G.R. No. L-4149            January 20, 1908

ENRIQUE F. SOMES, plaintiff-appellant,
vs.
RAFAEL MOLINA Y SALVADOR, ET AL., defendants-appellees.

Chicote and Miranda, for appellant.
Kinney and Lawrence and Rosado, Sanz and Opisso, for appellees.

JOHNSON, J.:

This is an action which was commenced in the Court of First Instance of Manila by virtue of a complaint filed on April 26, 1907, by the plaintiff, Enrique F. Somes, against Rafael Molina y Salvador, Aniceto Ruiz, Antonio de la Riva, and other defendants, case No. 5448 of the Court of First Instance of Manila. The facts in this case appear to be as follows:

By virtue of a written contract, dated Manila, July 27, 1903, Antonio de la Riva became debtor in the sum of $134,636.12, Mexican currency, the price agreed upon for the purchase of certain business in the Island of Catanduanes, belonging to Rafael Molina. This amount was to be paid in installments.

On or about the month of January, 1905, Molina filed a complaint in the Court of First Instance of the city of Manila against De la Riva for the recovery of the sum of P33,659.03, one of the installments, which action was registered under No. 3402, and later was brought to this court under No. 2721. (6 Phil. Rep., 12)

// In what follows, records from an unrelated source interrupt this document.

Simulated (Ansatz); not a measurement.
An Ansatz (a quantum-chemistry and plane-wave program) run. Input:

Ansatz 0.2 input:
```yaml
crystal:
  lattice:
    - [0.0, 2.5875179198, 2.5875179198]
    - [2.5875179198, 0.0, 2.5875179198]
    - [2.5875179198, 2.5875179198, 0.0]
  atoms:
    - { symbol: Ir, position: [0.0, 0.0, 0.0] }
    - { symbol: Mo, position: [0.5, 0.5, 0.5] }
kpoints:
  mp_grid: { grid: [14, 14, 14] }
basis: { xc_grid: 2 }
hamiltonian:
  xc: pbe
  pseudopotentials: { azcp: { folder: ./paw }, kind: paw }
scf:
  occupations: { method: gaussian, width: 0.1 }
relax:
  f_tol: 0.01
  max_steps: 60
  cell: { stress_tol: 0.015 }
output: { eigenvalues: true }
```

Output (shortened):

On approval of the bill of exceptions in the said case by the lower court, in order to suspend the execution of the sentence of the said court, the defendant Antonio de la Riva, perfected a bond, which was signed by De la Riva as principal and Enrique Somes and Roberto Spalding, jointly, as sureties for the sum of P35,000.

On the 22nd of March, 1906, this court rendered its decision in the said case No. 3402 of the court below (No. 27211 of the Supreme Court) affirming the sentence appealed from and the case was remanded to the lower court.

In the said court the plaintiff, Molina, asked that execution be issued against the said defendant, De la Riva, which execution was returned by the sheriff with the statement that no property belonging to the defendant, De la Riva, could be found within his jurisdiction. The plaintiff then asked the lower court for an alias execution against the sureties, Enrique Somes and Roberto Spalding, and these persons were cited to appear and show cause why such execution should not issue against them upon their obligation upon the said bond.

These sureties alleged that the debtor, De la Riva, had property to the value of more than P200,000 in the Island of Catanduanes, but it appeared that such property was in the hands of a receiver duly appointed, and the lower court therefore issued the order of execution against the said sureties. From this order they appealed to this court. The registered number of that case is 34122 in this court. This court decided that appeal (January 19, 1907) affirming the order of the court below and the case was returned to the said lower court, ordering the execution of the former judgment of this court in case No. 3402 (No. 2721 of this court).

At the same time this court affirmed another judgment in favor of Molina and against De la Riva (No. 3829 of the court below and No. 30973 of this court, 5 Off. Gaz., 102) and in this last decision of the Supreme Court the appointment of the said receiver of the property belonging to De la Riva was declared null and void.

Those cases having been returned to the court below, Molina asked for an execution against the sureties of Dela Riva and these sureties appeared before the court and asked that the execution be directed against the property of the debtor, for the reason that this court had already declared null the appointment of the receiver of the property of the said debtor.

After various orders had been issued by the court below, the court ordered execution against the sureties.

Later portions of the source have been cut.